Photo at left from The New York Times.
The Songs Remain the Same, Just Played a Little Slower
By BEN RATLIFF, The New York Times
December 12, 2007, Music Review
As we all should, of course!
LONDON — Some rock bands accelerate their tempos when they perform their old songs decades after the fact. Playing fast is a kind of armor: a refutation of the plain reality of aging — all that unregainable enthusiasm and lost muscle mass — and a hard block against a band’s lessened cultural importance.
But Led Zeppelin slowed its pace down a little. At the O2 arena here on Monday night, in its first full concert since 1980 — without John Bonham, who died that year, but with his son, Jason, as a natural substitute — the band found much of its former power in tempos that were more graceful than those on the old live recordings. The speed of the songs ran closer to that on the group’s studio records, or slower yet. “Good Times Bad Times,” “Misty Mountain Hop” and “Whole Lotta Love” were confident, easy cruises; “Dazed and Confused” was a glorious doom-crawl.
It all goes back to the blues, where oozing gracefully is a virtue, and from which Led Zeppelin initially got half its ideas. The band’s singer, Robert Plant, doesn’t want you to forget that: He introduced “Trampled Under Foot” by explaining its connection to Robert Johnson’s “Terraplane Blues,” and mentioned Blind Willie Johnson as the inspiration for “Nobody’s Fault but Mine.” (Beyond that, the band spent 10 luxuriant minutes each in two other blues songs from its back catalog: “Since I Been Loving You” and “In My Time of Dying.”)
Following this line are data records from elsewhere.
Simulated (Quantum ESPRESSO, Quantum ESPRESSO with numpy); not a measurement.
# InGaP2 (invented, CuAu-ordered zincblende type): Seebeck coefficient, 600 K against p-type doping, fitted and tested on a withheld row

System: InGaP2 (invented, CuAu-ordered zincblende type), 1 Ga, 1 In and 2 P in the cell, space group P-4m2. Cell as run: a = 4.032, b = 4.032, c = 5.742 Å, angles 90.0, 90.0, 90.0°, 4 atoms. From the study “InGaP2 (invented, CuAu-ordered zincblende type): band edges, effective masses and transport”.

Ahmet Ertegun, to whom the concert was dedicated, would have been satisfied, sure as he was of the centrality of Southern black music to American culture. Mr. Ertegun, who died last year, signed Led Zeppelin to Atlantic Records; the show was a one-off benefit for the Ahmet Ertegun Education Fund, which will offer music students scholarships to universities in the United States, England and Turkey, his homeland.
By the end of Zeppelin’s more-than-two-hour show, it was already hard to remember that anyone else had been on the bill. But the band was preceded by Bill Wyman’s Rhythm Kings — a good-timey rhythm-and-blues show with revolving singers including Paolo Nutini and Albert Lee, as well as a few songs each by Paul Rodgers (of Free and Bad Company) and Foreigner — who all had recorded for Atlantic under Mr. Ertegun.
There was a kind of loud serenity about Led Zeppelin’s set. It was well rehearsed, for one thing: Planning and practice have been under way since May. The band members wore mostly black clothes instead of their old candy-colored wardrobes. Unlike Mick Jagger, Mr. Plant — the youngest of the original members, at 59 — doesn’t walk and gesture like an excited woman anymore. Some of the top of his voice has gone, but except for one attempted and failed high note in “Stairway to Heaven” (“There walks a la-dy we all know ...”), he found other melodic routes to suit him. He was authoritative; he was dignified.
As for Jimmy Page, his guitar solos weren’t as frenetic and articulated as they used to be, but that only drove home the point that they were always secondary to the riffs, which on Monday were enormous, nasty, glorious. (He did produce a violin bow for his solo on “Dazed and Confused” during that song’s great, spooky middle section.)
John Paul Jones’s bass lines got a little lost in the hall’s acoustics — like all such places, the 22,000-seat O2 arena is rough on low frequencies — but he was thoroughly in the pocket with Jason Bonham; when he sat down to play keyboards on “Kashmir” and “No Quarter” and a few others, he simultaneously operated bass pedals with his feet, keeping to that same far-behind-the-beat groove.
And what of Jason Bonham, the big question mark of what has been — there’s no way to prove this scientifically, but let’s just round it off — the most anticipated rock reunion in an era full of them? He is an expert on his father’s beats, an encyclopedia of all their variations on all the existing recordings. And apart from some small places where he added a few strokes, he stuck to the sound and feel of the original. The smacks of the snare drum didn’t have exactly the same timbre, that barbarous, reverberant sound. But as the show got into its second hour, and a few of the sound problems were gradually corrected, you found yourself not worrying about it anymore. It was all working.
Led Zeppelin has semi-reunited a few times in the past, with not much success: short, problematic sets at Live Aid in 1985 and at Atlantic Records’ 40th anniversary concert in 1988. But this was a reunion that the band had invested in, despite the fact that there are no plans yet for a future tour; among its 16 songs was one it had never played live before: “For Your Life,” from the album “Presence.”
The excitement in the hall felt extreme, and genuine; the crowd roars between encores were ravenous. At the end of it all, as the three original members took a bow, Mr. Bonham knelt before them and genuflected.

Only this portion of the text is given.